Economic authoritarians of all stripes (these’d be Hayek’s “socialists of all parties”: I’m not singling out the Left here) love to argue that markets can only operate — or only operate at the levels they do — thanks to the complex (and expensive) framework of society. Thus, since commerce is contingent on society, commercial agents owe society for the benefits they reap — and therefore taxation is just payment rather than theft. You gotta pay for the apparatus of contract (and criminal) law, a strong military to keep the bad guys away, schools and colleges to educate your employees, and so on. The tax man is just internalizing an external cost. Right?
Megan McArdle wonders why we don’t apply the same reasoning to other private interactions that, like commerce, benefit from a well-ordered society:
You can only make money in the context of society, and so society has a right to regulate your transactions, and seize the proceeds, in any way that society sees fit.
And yet, the argument applies just as well to our sex lives or our political beliefs: they take place in the context of all sorts of government protections, from rape prosecutions to whistleblower laws. Without markets and the government, the “anything between two consenting adults” morality to which the majority of the elite subscribes would be impossible; the closest substitute for these things is family, and families have a very clear, deep, and persistent interest in regulating the sexual behavior of their members.

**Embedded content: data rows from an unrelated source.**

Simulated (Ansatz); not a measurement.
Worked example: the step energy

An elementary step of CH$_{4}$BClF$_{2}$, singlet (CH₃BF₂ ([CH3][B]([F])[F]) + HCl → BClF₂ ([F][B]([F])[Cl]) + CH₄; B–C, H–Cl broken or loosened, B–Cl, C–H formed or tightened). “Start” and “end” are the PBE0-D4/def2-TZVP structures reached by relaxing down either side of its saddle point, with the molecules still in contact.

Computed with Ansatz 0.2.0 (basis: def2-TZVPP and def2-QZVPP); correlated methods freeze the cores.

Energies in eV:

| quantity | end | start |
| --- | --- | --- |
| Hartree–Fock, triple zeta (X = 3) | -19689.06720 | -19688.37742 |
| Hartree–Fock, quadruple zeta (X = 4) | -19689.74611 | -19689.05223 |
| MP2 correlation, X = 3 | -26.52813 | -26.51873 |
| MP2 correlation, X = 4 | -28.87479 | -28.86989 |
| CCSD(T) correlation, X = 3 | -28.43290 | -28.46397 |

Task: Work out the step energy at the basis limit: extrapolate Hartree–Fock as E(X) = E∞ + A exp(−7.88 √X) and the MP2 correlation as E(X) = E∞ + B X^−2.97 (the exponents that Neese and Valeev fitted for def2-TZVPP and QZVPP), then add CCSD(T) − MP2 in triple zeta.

Does this mean that the government (or our employers) may properly restrict our sexual behavior to that of which a majority of our neighbors approve? That bed you’re having sex in probably travelled on the interstate highway system, so standby for government inspection….
No? The government can’t do that? Then why is this argument supposed to be a telling blow against arguments for strong property rights and freedom from interference in voluntary economic transactions?
Of course, the government has regulated sexual behaviour based on what an apparent majority thinks is best for society. Hence prohibitions on miscegenation, sodomy, polyphilia, and other acts between consenting adults — most of which have either fallen entirely out of favour or are rapidly doing so, as people have come to recognize that government has no business in the sex lives of its citizens, even if it enables them.
What does this say about regulation of commerce?
There are appropriate laws concerning sex — all of which prohibit aggression. The same naturally applies to commerce. But as Don Boudreaux notes (curiously without referencing the lex mercatoria), you don’t need a government to have laws.